Saturday, March 24, 2012

Book Review: The Story of Art

E.H. Gombrich's The Story of Art, is one of my favorite books of all time and one of the most influential books in the creation of this blog.  For nonfiction, it is an absolute page turner, impossible to put down.  Gombrich gives a survey of the entirety of art history, as much as we know, through the early twentieth century.  Each chapter covers a specific time and place, its architecture, paintings and sculpture.  He has a knack for looking at art and picking out details, showing the mindset of each era and artist and explaining our intuitive enjoyment of things.  The only flaw of the work is the missing chapters on Eastern art.  The Story of Art is a must-read for any beginner who wants to know anything about art. 

The story begins in prehistoric times with cave drawings, then moves to Egypt, then the Greeks and Romans, then the early Christian era, followed by the Middle Ages, Renaissance, and onto modern art, to put it briefly.  Each chapter looks at a specific time and place, such as Tuscany and Rome in the early sixteenth century.  He begins with the architecture, comparing it to what had come before, noting the changes and "advancements."  He then proceeds to use this same approach in dealing with paintings and sculpture. This is primarily a look at the creative artists and works that broke new ground.  New creation is the trajectory of Western culture.  Throughout this, he may bring in some level of historical context and related concerns, such as the Protestant Reformation and its effect on the art world. 

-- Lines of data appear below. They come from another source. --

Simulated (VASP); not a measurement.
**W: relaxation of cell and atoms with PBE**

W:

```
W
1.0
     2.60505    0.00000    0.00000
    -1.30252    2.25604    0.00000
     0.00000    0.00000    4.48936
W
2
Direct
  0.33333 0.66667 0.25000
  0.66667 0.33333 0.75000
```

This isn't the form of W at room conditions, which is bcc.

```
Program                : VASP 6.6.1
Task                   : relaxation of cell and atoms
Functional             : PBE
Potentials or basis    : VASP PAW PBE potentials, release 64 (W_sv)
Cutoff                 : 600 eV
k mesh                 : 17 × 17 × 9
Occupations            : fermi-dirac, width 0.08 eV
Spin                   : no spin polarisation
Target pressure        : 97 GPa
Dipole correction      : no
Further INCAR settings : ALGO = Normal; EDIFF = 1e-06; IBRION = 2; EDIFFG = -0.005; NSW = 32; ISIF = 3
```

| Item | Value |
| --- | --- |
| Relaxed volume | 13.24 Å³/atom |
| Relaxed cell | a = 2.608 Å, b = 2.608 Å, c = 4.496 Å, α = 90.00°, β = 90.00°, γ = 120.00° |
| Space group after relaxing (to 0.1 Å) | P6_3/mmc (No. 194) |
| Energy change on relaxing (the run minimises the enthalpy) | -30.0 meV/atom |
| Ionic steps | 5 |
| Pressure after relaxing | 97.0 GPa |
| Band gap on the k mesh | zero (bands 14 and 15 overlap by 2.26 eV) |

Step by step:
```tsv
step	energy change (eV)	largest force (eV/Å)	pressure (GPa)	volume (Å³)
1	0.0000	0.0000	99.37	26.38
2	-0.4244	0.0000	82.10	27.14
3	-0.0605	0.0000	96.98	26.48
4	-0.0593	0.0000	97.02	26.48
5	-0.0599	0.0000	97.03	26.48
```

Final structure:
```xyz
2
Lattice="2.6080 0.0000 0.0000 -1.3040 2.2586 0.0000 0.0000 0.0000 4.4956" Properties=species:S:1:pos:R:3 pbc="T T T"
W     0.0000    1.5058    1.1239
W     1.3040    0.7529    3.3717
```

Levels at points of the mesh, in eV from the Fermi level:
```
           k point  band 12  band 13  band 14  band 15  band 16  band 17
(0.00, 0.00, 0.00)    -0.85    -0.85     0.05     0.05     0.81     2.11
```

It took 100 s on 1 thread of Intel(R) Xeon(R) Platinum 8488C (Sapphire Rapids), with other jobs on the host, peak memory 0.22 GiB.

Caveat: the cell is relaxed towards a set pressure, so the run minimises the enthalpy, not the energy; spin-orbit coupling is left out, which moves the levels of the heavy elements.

Gombrich has an amazing skill for analyzing art, and in layman's terms.  He can rather fully and intelligently explain our intuitive enjoyment of different works of art.  Another technique he uses is to find a work that we intuitively enjoy and then analytically rips it to shreds and you can't enjoy it as much any more.  He also does the reverse of this with things originally found not enjoyable.  He is incredible to read in the way he explains, each era, each school, each artist and his motivations.  He understands the framework and preoccupations of each era.  He makes a defense of nearly everything against the reader's unconscious prejudices.  His look at modern art, something the average person can only describe as "dumb," is very enlightening.  The in-depth looks at each era acquaint us with art theory and not mere trivia facts.

My only superficial complaint is that the book only had one, albeit very good, chapter on Eastern art.  I have yet to find a readable book like this on Eastern art, but I would certainly welcome it.

The Story of Art is a book I recommend everyone read immediately.  It is a beginner book that effortlessly opens up entire worlds.